Weighed by the heavy burden of climate change, and the ecological poverty of the mountains he loves, Alex Roddie takes a long walk from despair to hope.
These days, when I go hillwalking or backpacking in the Scottish mountains, I can't help but see the damage. Was I happier all those years ago, enjoying those magical first few seasons of mountaineering almost completely oblivious of the ecological degradation, the vanished habitats, the impact of climate change? To be honest, yes. In the intervening years I've acquired a bit more of an ecological education. Would I go back to that state of blissful ignorance? No, even though knowledge of what we have lost can be a heavy burden.
In May 2019, during a heatwave, I found myself on the summit of Stob a' Choire Odhair about an hour after dawn, roasting under a fierce sun. Below me, heat haze shimmered and danced over Rannoch Moor's countless lochans. This backpacking trip over the Munros of the Blackmount west towards Glen Etive was supposed to be a shakedown hike for my upcoming Pyrenean Haute Route, so I'd come equipped for hot and dry conditions. My incredibly stylish desert-style hat was already proving its worth in protecting my ears and neck. I've never quite been able to wear it in the UK and keep a straight face, but for once it felt like the right hat for the job.
I should have been leaping for joy. I was high on a Scottish peak in flawless early summer weather, with a long, classic traverse over some of the finest hills in the West Highlands ahead of me. And I was looking forward to it – especially to the wild camp on the ridge that evening. But my head buzzed with anxiety, doubt and confusion.
Although I'm wary of glorifying pristine wilderness that has probably not existed for thousands of years, I find it hard to hike in the Highlands without a constant sadness
Heatwaves, of course, do come along every now and again, even in soggy Scotland. This time felt different. This time I had started to notice a pattern coming together over my last few trips to the mountains, and though this was far too patchy and circumstantial to mean anything at all, anxiety doesn't care about logic.
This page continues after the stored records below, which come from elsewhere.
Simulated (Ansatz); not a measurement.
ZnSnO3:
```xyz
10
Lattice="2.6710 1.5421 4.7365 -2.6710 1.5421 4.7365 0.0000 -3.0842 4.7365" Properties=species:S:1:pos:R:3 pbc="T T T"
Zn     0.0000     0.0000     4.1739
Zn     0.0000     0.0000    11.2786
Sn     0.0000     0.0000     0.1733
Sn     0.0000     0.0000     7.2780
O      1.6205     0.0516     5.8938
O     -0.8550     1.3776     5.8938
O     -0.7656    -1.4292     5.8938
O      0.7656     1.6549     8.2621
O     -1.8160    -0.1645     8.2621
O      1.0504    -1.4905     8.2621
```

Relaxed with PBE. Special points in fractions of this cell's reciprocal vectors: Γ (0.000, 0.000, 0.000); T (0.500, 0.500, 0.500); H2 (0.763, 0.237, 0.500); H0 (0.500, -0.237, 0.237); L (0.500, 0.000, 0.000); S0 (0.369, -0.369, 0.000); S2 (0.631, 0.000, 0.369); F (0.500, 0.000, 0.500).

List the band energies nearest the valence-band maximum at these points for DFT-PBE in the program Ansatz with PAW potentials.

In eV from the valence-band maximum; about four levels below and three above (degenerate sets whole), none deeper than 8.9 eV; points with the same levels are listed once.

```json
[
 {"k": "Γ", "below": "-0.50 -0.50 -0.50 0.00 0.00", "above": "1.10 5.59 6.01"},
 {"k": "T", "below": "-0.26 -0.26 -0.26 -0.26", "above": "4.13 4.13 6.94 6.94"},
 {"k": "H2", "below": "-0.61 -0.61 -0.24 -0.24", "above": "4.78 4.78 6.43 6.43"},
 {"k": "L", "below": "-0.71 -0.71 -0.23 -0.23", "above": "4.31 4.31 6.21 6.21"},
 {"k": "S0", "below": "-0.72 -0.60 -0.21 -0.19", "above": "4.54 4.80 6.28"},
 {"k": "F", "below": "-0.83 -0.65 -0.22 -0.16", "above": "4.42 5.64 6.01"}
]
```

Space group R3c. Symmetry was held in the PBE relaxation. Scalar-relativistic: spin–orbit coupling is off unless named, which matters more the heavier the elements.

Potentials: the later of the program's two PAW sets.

In February, I'd hiked the Cape Wrath Trail, the classic long-distance hike from Fort William to Cape Wrath. Winter is a hard time of year for the CWT. I'd gone equipped with ice axe, crampons, snow shoes, and winter camping gear, but winter vanished after the first few days and it never came back. On the 12th of February I sent my snow shoes home. On the 15th I was hiking in sunglasses and sweating in my base layer. On the 27th, after a week of summery conditions, my camp was invaded by hundreds of ticks. I started to wish I'd packed gear and clothing more appropriate for summer than winter. Most of all, though, I felt desperately alarmed. Although the plural of anecdote is not data, I knew that something was wrong.
Route notes: A big multi-day walk with lots of up and down, some straightforward ungraded scrambling, and much steep rough ground. A few pathless sections will test nav skills in poor visibility. Most walkers will take two days in summer conditions, but this is a perfect route for a backpacking weekend – once up high, there are almost limitless opportunities for wild camping spots. In typical summer conditions there are several places where it's possible to collect water. In winter it will be a considerably more serious undertaking.
Transport: This is an ideal walk to do by public transport (which is how the author did it). Bridge of Orchy, where the route starts and finishes, is served by regular trains and buses. For more information see Traveline Scotland.
Back on the silent ridges of the Blackmount, after a brief siesta I decided to crack on. The Aonach Eagach is arguably the best bit of the whole ridge – no, not that Aonach Eagach, but the shorter, less difficult one attached to Stob Ghabhar, the next peak on my itinerary. Approaching from the east, this scrambly ridge offers a great route to the summit with plenty of easy scrambling interest. It felt good to reach for holds and feel the dynamic poise and balance of scrambling once again. There were even a few decent snow wreaths hanging on beneath Stob Ghabhar's east face, which helped to keep my anxieties at bay for a little while. Despite the unseasonal heat, it looked like a May day in the Highlands should look: snow, sun, scrambling. The good stuff.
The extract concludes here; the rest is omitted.